When laying out a printed circuit board with an unfamiliar IC that is clocked internally at a high frequency, it is a good idea to treat every pin on that IC as if it were a high-frequency source with the same characteristics as the internal clock. Otherwise, the power or low-speed digital traces could be the most significant sources of radiated emissions.
Identifying Current Paths
Perhaps the most important distinction between digital circuit designers and EMC engineers is that EMC (and signal integrity) engineers pay close attention to the currents flowing in a circuit as well as the voltages. This is a very important point. Most poor designs are the direct result of neglecting to consider where the signal currents were likely to flow.

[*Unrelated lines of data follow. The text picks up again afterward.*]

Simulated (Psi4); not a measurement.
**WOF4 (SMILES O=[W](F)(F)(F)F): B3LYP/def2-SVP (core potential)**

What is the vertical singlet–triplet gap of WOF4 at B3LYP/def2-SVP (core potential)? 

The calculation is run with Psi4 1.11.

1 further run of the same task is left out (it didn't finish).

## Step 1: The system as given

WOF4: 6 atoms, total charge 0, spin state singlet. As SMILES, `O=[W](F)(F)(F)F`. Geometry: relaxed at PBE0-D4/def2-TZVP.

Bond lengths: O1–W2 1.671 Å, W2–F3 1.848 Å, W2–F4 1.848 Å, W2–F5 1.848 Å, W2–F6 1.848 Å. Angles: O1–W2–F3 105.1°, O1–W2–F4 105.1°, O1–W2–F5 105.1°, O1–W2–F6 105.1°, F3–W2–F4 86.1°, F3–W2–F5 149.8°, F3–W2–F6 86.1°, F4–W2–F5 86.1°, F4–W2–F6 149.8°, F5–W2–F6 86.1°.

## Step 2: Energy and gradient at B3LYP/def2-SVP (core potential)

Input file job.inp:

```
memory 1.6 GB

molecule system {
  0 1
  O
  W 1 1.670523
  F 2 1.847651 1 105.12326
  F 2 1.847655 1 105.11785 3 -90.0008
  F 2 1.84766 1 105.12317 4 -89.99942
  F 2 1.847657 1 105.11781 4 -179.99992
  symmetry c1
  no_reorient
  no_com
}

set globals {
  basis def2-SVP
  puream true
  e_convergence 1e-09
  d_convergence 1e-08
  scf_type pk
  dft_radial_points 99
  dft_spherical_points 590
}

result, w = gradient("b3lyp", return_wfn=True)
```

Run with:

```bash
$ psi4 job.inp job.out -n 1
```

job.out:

Although this has already been discussed in a previous section, the subject of current path identification is so crucial to good printed circuit board design that it's worth reviewing the main concepts here. First and foremost,
1. Current flows in loops.
The same amount of current that flows out one side of a source must be drawn in from the other side. Also,
2. Current takes the path of least impedance.
At low (kHz and lower) frequencies, impedance is dominated by resistance, so current takes the path(s) of least resistance. At high (MHz and higher) frequencies, impedance is dominated by the inductance term so the current takes the path of least inductance.
Consider the circuit board layout illustrated in Figure 6. A 50-MHz signal propagates on a trace above a plane from Component A to Component B. We know that an equal amount of current must therefore flow from Component B to Component A. In this case we’ll assume that this current exits the pin of Component B labeled GND and makes its way back to the pin of Component A labeled GND. Since a solid plane is provided and the ground pins of both components are close, it is tempting to conclude that the current takes the shortest path between them. However, we now know that this is not correct. High-frequency currents take the path of least inductance or the path of least loop area. The majority of the signal current returning on the plane therefore flows in a narrow path (Path 2) directly underneath the signal trace.
Figure 6: Which path does the signal return current take?
If the plane were to be gapped for any reason, as shown in Figure 7, a gap in position 2 would have little effect on the signal integrity or on radiated emissions. A gap in position 1 however, could result in significant problems. Current returning on the plane under the trace is forced to go around the gap. This significantly increases the signal loop area.
At low frequencies (generally kHz frequencies and below), the resistance of the planes tends to spread the current out so that current flowing between two distant points can cover most of the board as shown in Figure 8. On mixed signal boards, with low-frequency analog and digital components, this can create problems. Figure 9 illustrates how a well-placed gap in the ground plane can protect circuits located in a particular region of the board from low-frequency return currents flowing in the plane.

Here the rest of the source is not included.